IMDB tells me that Scott Eastwood was in Brad Pitt’s Fury, and I vaguely remember people saying how much he looks like his famous father at the time.  Scott does echo Clint’s thin build and unpretentious demeanor, but he’s visibly more comfortable and conveys compassion more readily than his father.  Scott certainly looks era-appropriate for this movie, as if he’d walked out of a wartime photograph.  He gives a convincing performance here, full of grit and dogged determination while always reminding us about his injuries.  The movie is a star vehicle for him, and Scott makes a solid case for himself getting showier roles in bigger projects.

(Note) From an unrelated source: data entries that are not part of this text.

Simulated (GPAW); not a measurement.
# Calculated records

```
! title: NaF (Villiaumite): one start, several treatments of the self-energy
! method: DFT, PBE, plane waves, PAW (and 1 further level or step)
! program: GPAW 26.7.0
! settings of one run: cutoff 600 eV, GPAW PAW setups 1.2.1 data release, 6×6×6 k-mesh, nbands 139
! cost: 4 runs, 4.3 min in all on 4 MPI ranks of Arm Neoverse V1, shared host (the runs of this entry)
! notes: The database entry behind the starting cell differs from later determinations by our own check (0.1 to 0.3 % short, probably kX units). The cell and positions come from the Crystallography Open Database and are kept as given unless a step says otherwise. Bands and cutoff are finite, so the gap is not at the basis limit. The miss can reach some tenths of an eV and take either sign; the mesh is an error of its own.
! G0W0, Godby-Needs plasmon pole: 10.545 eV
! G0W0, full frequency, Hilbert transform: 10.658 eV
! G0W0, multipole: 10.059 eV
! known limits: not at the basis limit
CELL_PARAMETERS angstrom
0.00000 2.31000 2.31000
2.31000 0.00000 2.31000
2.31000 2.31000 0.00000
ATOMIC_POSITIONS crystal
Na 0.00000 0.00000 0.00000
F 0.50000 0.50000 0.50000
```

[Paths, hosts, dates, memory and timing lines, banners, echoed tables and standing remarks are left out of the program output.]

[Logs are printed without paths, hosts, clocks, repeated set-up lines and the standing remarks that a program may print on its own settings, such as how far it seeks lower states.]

Writer-director Rod Lurie has made war movies before, and this one is convincingly authentic.  He allows brutal scenes to play out without flinching, and ratchets up the tension in the movie’s longer scenes.  The dialog is a flaw, but ultimately not fatal.  The movie’s coincidences are incredible, but I went along with them because Lurie avoids drenching them in sentimentality.  Like the movie’s hero, Lurie says what he wants to say without fanfare, and I respected his conservative approach to the material.

As an “untold story of WWII” movie, Lucky Strike certainly has novelty on its side in showing us how important cigarettes and radio communications were in saving soldier’s lives.  Regardless, it’s an effective small-scale story of survival grounded by a fine performance by Scott Eastwood.  Mildly Recommended.

Analysis

So, another movie about WWII trivia?  Yes, and I enjoyed it just the same.

Did we need a movie that basically says that smoking saved lives?  No, but that’s a very simplistic take on what Lucky Strike is about.

The message behind this movie (and others like it) is how important everyone’s contribution was towards winning the war.  Everyone who served played a role in the victory, no matter how small their impact was.

In taking the time for us to get to know these soldiers before they’re killed, Lucky Strike is honoring them for their service.  Many died not long after they reached their arena of combat.  Lucky Strike says that it’s important for us to remember everyone who gave their all to protect our freedoms, that they were just as important as those who received medals.

Similarly, the movie uses Mrs.Caldwell as a stand-in for those who supported the war with their hard work.  War stories are often about soldiers being brave, it’s easy to forget about those who made the equipment that ensured the survival of soldiers like Captain Castle.  The movie uses the denial of Mrs. Caldwell’s pension to represent the lack of respect given to those who supported the war effort through their hard work.  

For Castle, unlocking Mrs. Caldwell’s pension was personal.  He did it to express his gratitude for someone who (indirectly) kept him alive.  In showing him doing this, the Lucky Strike reminds us that everyone who played a part in the war deserves to be honored, including civilians.  The movie tells us that not everyone who played a role in WWII was as heroic as Captain Castle, but he wouldn’t be alive without their help.

Victory is in the details

Films often pivot on a character remembering a key detail in a critical moment.  Lucky Strike might be the first one where this moment conceivably changed the course of human history.  The movie lays the groundwork for this setup and payoff in the early going, when Castle reminds a subordinate to light his cigarette from the brand end.  This storytelling method is very common in movies because it rewards the audience for paying attention.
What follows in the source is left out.